Imagine a disc-shaped part, such as a bicycle wheel, with a weight taped to the rim. When the bike is lifted off the ground, the wheel will rotate and come to rest with the weight at the bottom. If you were to spin the wheel, the bike would shake as the wheel tried to rotate about the center of the wheel’s mass, which is no longer located at its axle. The problem can be corrected by removing the weight or by adding an equal weight directly opposite from the unbalancing weight.
This is the purpose of equipment designed and built by Hines Industries Inc. of Ann Arbor, MI. The company makes fully and semiautomatic machinery for balancing rotating parts, such as propellers, impellers, armatures, pulleys, mower blades and turbo chargers. For these parts to operate optimally, they must be balanced. Hines Industries’ machines check the mass distribution of a rotating part and, if necessary, adjust it to ensure that the part doesn’t wobble or vibrate during operation.
Weight can be removed from a part by drilling, surface grinding, milling or punching, depending on the part and the material it’s made from. Weight can be added by welding, applying epoxy and insertion.
One of the company’s latest machines is a fully automatic system to balance drums for automatic transmissions. The transmission drum connects the central or sun gear to the exterior half of the clutch pack. Manual transmissions do not require these drums because manually operated gears slide along shafts to engage or disengage. In automatic transmissions, gears do not move other than to spin, so the drum is needed to engage and disengage the gears.
The transmission drum is constructed with an open seam. This allows the diameter of the drum to be controlled by a steel band with a friction-generating substance on the inside surface. The band is anchored at one end and connected to a hydraulic servo mechanism at the other. Tightening and loosening the band affects the engagement of the drum half of the clutch pack with the planet gear the other half of the clutch pack. In this way, an automatic transmission is able to change gears according to engine speed.
The drums, which are machined from aluminum, are delivered to the fully enclosed machine via conveyor. A robot picks up the drum and places it on the balancing instrument. The instrument spins the drum, measures the forces acting on it, and determines where to remove material and how much material to remove.
Next, the robot places the drum in a fixture below a servo press from Promess Inc. The press is equipped with a punch 3 millimeters in diameter. The fixture rotates the drum to the precise spot where material must be removed. Then, the press punches a hole in the drum. Depending on how much material must be removed, the machine might rotate the drum and punch several holes. Next, the robot removes the drum and places it back in the balancer for a recheck. If the part is good, it will be transferred to the next station. If it needs additional weight removed, it will return to the punching station.

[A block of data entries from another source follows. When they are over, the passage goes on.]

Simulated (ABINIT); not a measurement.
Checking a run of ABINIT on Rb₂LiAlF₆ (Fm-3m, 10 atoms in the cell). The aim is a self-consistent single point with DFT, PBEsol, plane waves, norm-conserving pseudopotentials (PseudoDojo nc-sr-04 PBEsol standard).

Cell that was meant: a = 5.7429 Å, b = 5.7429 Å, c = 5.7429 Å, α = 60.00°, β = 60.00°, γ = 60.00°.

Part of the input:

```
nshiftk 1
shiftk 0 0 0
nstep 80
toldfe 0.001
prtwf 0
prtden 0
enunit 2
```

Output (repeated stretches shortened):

The press isn’t programmed to go to a particular force, but rather a position—specifically, the exact point at which the punch goes completely through the wall of the drum, says Adam Christensen, applications engineer for Promess.
“At the same time, the press is monitoring the force,” he explains. “You want to see a specific force for the punching operation. If it takes too much force, it might mean the metal is too hard or the punching tool is getting dull. You don’t want a dull punch, because it could bend the drum or produce burring on the opposite side.”
Hines engineers chose a Promess press for the operation because they wanted precise control of the position and speed of the ram. “The drum is supported centrally, and there’s just enough space cut out to enable the punch to work,” says Christensen. “You want to fully penetrate the material, but not go through the nest.”
“We’ve supplied quite a few presses for Hines,” he adds. “One of Hines’ customers has six or seven of our machines, each for different size drums.”